Our industry associates the ability to think, act and execute creatively with age. Not talent. And the only culture we tolerate is of the POP kind. Growing old correlates with the incapacity to learn, change or even use new technology. Even the algorithms agree. Listen to the Backstreet Boys on Spotify, and you are in imminent danger to be retargeted with an ad for the latest Swiss hearing aid device or a sleek titanium hip replacement.

That ‘discomfort’ with age has nothing to do with any digital transformation. It has been transporting senior marketers into an inverted ‘Hunger Games’ for decades – a parallel universe where all the 40+ have been retired en masse to pursue other, mostly personal, interests. The 2018 IPA census showed that only 6% of staff in member agencies are over 50, compared with 31% of the workforce.

It’s an economic catastrophe and management nonsense, no less. And it is ridiculously devoid of any ground.

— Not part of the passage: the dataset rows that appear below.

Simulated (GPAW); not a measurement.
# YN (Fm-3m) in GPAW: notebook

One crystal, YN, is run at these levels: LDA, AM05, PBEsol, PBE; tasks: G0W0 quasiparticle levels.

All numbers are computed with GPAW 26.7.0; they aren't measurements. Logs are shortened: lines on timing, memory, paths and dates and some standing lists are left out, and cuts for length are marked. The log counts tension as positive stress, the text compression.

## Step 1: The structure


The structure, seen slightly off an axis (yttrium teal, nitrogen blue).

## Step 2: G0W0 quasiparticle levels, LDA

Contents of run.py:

In a study carried out from 2007 to 2021, James Freyer (Dartmouth College) demonstrated that there is a strong and robust correlation between the size of the prime-age workforce, centered around the 40-year-old cohort, and total productivity. Forces that are relatively (too) young or (too) old tend to have lower productivity. The more diverse a business is – in terms of gender, ethnicity and age – the more successful the business will be. Simply put, diverse businesses are more profitable.

Why is it then that the marketing function is so much more age-biased than, say, finance or logistics? Does age really correlate negatively to strategic thinking, creative inspiration or innovation adoption?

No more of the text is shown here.